Monday, September 4, 2023

Ministry-Sized Hole

 If you’ve known me for awhile,

Then you know that I am an ordained Baptist minister

Who once thought herself called to full-time vocational ministry.

 

I have two graduate degrees:

A Master of Divinity in Christian Education and a Master of School Administration.

If I were to get another degree, I would most likely pursue a Doctorate of Ministry,

But unfortunately, I haven’t found a program compatible with my life as a public-school music teacher because

I’m technically not “in the ministry,” and

My schedule is not set up for day-time school.

 

Yet there is a constant yearning—

A ministry-sized hole that longs to be filled.

I often wonder what I’m doing with my life,

Spending my days with snotty-nosed kids who don’t know how to tie their shoes or

Stinky kids who haven’t yet figured out that they need deodorant.
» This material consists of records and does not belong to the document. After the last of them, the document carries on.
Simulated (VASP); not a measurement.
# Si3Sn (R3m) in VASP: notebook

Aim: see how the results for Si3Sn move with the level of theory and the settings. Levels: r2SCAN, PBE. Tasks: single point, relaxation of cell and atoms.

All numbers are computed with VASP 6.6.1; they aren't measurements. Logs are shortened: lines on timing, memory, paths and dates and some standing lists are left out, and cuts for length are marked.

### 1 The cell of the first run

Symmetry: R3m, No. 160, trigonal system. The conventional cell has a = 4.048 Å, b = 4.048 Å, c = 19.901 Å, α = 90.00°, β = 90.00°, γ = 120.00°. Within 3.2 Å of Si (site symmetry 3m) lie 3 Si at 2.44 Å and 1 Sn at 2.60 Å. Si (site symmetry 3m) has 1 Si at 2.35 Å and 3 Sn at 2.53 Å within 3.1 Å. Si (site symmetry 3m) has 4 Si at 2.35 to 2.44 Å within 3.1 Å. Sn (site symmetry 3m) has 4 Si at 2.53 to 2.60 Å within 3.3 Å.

I often hear echoes of voices telling me that I’m “wasting my gifts” and that

I could be “doing so much more.”

 

 

I didn’t want to go to church yesterday.

Sometimes, when church is over 30 minutes away,

One just doesn’t feel like making the drive.

But I did.

And the Holy Spirit completely, totally, 100% unexpectedly showed up and poured certainty into my ministry-sized hole.

 

Pastor Ann’s sermon was not about vocational call.

She spoke about that a few weeks ago.

I was moved by the notion that all vocations are called to share the love and grace of Jesus Christ.

But even then, the ministry-sized hole gaped open.

 

Then yesterday, while preaching a sermon about “The Good Life,”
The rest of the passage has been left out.